Cyclone Phailin made landfall near the town of Srikakulam in Andhra Pradesh with driving rain and wind speeds of nearly 200kph.

A few hours before the storm hit, about 200 villagers were jammed into a two-room schoolhouse in the village of Subalaya in Odisha, about 30 kilometres from the coast, where emergency officials were distributing food and water.

The roads were almost completely empty of traffic, but two lorries pulled up to the school with more evacuees. Children shivered in the rain as they stepped down from the vehicles, following women carrying bags jammed with possessions.

Many had fled low-lying villages for the shelter of the concrete school. Some left behind relatives who feared the storm could wipe out lifetimes of work.

“My son had to stay back with his wife because of the cattle and belongings,” said Kaushalya Jena, 70, weeping in fear inside the makeshift shelter. “I don’t know if they are safe.”

In Berhampur, a town in Odisha about 10 kilometres inland, the sky darkened quickly as the storm hit, with strong winds and rain pelting the empty streets.

“My parents have been calling me regularly … they are worried,” said Hemant Pati, 27, who was holed up in a Berhampur hotel with 15 other people from Srikakulam.

The hotel manager said he would bar the doors against anyone trying to enter, and there would be food, water and electricity from generators only for guests of the Hotel Jyoti Residency. “Nobody can come inside, and nobody can go out,” Shaik Nisaruddin said.
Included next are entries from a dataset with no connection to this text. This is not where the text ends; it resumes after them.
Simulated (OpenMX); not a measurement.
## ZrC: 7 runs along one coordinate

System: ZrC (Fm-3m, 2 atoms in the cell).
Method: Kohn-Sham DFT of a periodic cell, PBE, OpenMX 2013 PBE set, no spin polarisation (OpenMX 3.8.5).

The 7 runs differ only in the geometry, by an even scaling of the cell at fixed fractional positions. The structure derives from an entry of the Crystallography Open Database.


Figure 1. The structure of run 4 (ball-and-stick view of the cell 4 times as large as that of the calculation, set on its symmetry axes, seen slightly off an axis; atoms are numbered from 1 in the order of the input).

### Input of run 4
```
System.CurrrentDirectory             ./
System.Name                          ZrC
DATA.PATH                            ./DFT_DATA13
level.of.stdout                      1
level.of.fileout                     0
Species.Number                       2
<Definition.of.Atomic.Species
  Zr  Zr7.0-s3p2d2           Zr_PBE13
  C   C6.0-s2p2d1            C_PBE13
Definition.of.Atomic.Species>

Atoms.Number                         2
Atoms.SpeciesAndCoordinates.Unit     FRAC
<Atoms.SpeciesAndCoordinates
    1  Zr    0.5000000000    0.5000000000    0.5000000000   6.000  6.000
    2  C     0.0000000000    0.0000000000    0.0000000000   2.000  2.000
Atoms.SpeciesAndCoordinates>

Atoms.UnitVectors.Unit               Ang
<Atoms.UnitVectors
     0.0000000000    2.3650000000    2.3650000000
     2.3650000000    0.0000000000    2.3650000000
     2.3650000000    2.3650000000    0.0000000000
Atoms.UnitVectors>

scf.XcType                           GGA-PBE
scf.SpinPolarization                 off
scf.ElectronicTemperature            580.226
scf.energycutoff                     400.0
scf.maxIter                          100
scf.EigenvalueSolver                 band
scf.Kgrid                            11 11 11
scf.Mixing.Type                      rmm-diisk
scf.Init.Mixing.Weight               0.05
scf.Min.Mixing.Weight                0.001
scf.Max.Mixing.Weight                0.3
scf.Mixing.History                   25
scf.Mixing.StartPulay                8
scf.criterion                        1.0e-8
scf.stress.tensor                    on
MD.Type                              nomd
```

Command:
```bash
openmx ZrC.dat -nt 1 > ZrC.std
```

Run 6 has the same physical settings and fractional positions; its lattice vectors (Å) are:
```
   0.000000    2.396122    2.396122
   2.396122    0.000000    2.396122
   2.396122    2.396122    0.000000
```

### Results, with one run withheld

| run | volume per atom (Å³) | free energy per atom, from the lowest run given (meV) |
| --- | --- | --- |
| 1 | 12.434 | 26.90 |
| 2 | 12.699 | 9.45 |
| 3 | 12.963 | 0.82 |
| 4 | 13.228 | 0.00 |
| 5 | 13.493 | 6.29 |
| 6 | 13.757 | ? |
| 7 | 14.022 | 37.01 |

The coastal states of Odisha and Andhra Pradesh bore the brunt of the cyclone’s force. Off the Odisha coast, the sea surged by nearly three metres, swamping small villages and farms.

“The skies have been completely dark for some time now, and the rain is continuous,” Soumitra Pattnaik, a resident of Odisha’s capital Bhubaneshwar, said an hour before landfall.

“The power has been cut since 9am, and it will be this way until the morning,” Mr Pattnaik said. “We’ve been told not to go outside for 24 to 48 hours.”

Phailin has been compared in strength to Hurricane Katrina, which damaged property worth US$81 billion (Dh297.27bn) in the United States in 2005. It also revived memories of a cyclone that hit Odisha in 1999, killing nearly 10,000 and causing $4.5bn in damage.

Jatin Singh, the chief executive of SkyMet, a private weather forecaster, said the coast was now far better prepared but the economic cost would be dire.

“I don’t think you’ll see 10,000 people dying here,” he said. “They’ve evacuated people living in mud and thatch huts, there has been more forewarning, and there are more cyclone shelters.”

It will take three to four weeks to assess Phailin’s economic effect, Mr Singh said, and fishing and agriculture would be hardest hit.

“There’s a [rice] paddy crop that is just ready for harvest,” he said, “but it is going to be wiped out because Odisha will get something like 250 millimetres of rain in half a day.”

The major port of Paradip ceased cargo operations on Friday and moved all its vessels – including an oil tanker – to safer harbours.

The 1999 cyclone wrecked Odisha’s economy. As much as 17.5 billion-rupees (Dh1.05bn) worth of crops were destroyed, 500,000 cattle were killed and thousands of fishing boats were destroyed. The state government had to finance the reconstruction of nearly 1.2 million homes, spending an estimated 70bn rupees on food, health and shelter. The Paradip port alone suffered 800m rupees’ worth of damage.

Odisha and Andhra Pradesh will continue to experience heavy rain for several days.

The precise location of Phailin’s landfall may have tempered its effect, the meteorologist Jeff Masters wrote on his Weather Underground blog yesterday.

“The region of the coast where Phailin hit is not as low-lying, though, which should keep the death toll due to storm surge much lower compared to the 1999 Odisha Cyclone, where more than 70 per cent of the deaths occurred due to the storm surge,” Mr Masters wrote.

But “Phailin’s heavy rains will be capable of causing very destructive flooding”.

Across the eastern coast, 2,000 National Disaster Response Force personnel fanned out to expedite evacuations and rescues.

The evacuees in Odisha and Andhra Pradesh have been housed in 500 purpose-built cyclone camps, with each shelter able to accommodate 1,500 people.

The National Disaster Management Authority has set up emergency contact centres in Odisha and Andhra Pradesh.